It's always the same, but it surprises me every time.
I live in the midwest. Michigan. It's a temperate climate with breathtaking season changes. I long to be a Southern California girl. I'm beginning to think a change in place could save my life.
There's always that first cold day. You go outside, maybe to take the kids to school, and the frigid air bites into you. You're shocked to see what in summer would have been dew, frozen all over the car. You have to warm the car up.
That day always surprises me. It's cold here for much of Spring, and it's getting down to the fifties now, early in September. I know every year that cold day will come, and many more will follow, but I'm taken aback every single time.
I know the dark day will come for me. I could be going along, wearing tiaras and enjoying the love of friends and family, and then something shifts on the inside. I try to ignore that unstable something. I listen for it, but I go on, never letting on that I heard it. I felt it move. It's begun.
I start to sleep more in the day time, while my wild mind prowls about in the night devouring information, books, emails, IM's, television, movies. But nothing fills.
And then another shift, but not just a shift. Something falls from a high shelf and shatters to floor in my soul. And I hear it. I feel the force of it crashing to my own grund zero, splittering whatever it is into a million little shards cutting into me.
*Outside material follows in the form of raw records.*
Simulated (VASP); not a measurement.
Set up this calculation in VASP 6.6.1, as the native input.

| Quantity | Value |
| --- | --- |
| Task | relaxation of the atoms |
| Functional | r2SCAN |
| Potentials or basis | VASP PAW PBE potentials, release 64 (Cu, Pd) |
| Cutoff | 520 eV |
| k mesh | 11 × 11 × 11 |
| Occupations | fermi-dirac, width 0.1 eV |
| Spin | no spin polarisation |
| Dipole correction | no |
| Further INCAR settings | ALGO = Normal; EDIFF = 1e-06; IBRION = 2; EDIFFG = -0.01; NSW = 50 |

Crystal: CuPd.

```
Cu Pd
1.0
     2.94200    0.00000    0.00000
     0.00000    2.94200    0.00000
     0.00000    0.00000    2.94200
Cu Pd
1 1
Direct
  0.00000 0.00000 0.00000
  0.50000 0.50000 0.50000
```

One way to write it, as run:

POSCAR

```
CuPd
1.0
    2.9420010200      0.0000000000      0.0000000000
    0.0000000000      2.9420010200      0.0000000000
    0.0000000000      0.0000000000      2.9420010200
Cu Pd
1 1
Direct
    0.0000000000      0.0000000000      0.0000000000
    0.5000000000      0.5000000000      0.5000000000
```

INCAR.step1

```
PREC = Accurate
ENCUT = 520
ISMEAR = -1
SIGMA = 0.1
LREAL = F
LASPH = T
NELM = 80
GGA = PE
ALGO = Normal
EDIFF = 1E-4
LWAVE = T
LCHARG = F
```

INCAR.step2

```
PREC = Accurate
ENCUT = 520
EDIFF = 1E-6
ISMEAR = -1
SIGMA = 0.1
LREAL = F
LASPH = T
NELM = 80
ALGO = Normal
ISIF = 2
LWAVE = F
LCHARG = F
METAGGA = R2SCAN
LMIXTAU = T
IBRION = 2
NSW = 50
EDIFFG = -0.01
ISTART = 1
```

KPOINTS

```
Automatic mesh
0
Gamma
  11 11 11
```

I don't eat but the bare minimum. And a little something sweet. I lie in bed willing myself to deal with this. To just keep breathing. I don't go anywhere not trusting what I'll want to do. I have to live. I tell myself I will win. I'll still be here in the Spring comes, but it feels like a lie. It's September. The days don't get swallowed hole by night descending before I cook dinner yet. I shouldn't be like this now. It shouldn't have fallen so soon, but it falls earlier every year.
I don't want to be this way. I don't want this suffering every year like clockwork. And don't tell me that I have a demon, or that I don't have faith, or that I'm speaking something negative. I've done more than I will ever tell you about. This is my cross and it doesn't move no matter how many times I ask Jesus to take it from me.
It's like darkness closing all around and I can't see anything. And that darkness is thick and palpable and it feels like God isn't real, only there is this part of me that knows God. This part that knows God does not forsake me. He actually enters the darkness with me. Holds me in it. This is the God who once asked that a particularly bitter cup be removed, and then said never the less, not My will. Your will be done.
I try to take my cue from Him.
I don't know why I tell you this, except that this is my story. I've learned to know God is with me no matter how dark the night. Maybe someone needs to hear simply that. Maybe someone is feeling about the ground for another hand, and just keeps coming up with fists full of dirt.
I'm here with a bit of good news. I promise you that God's hand rest atop yours. No matter how dirty they've become.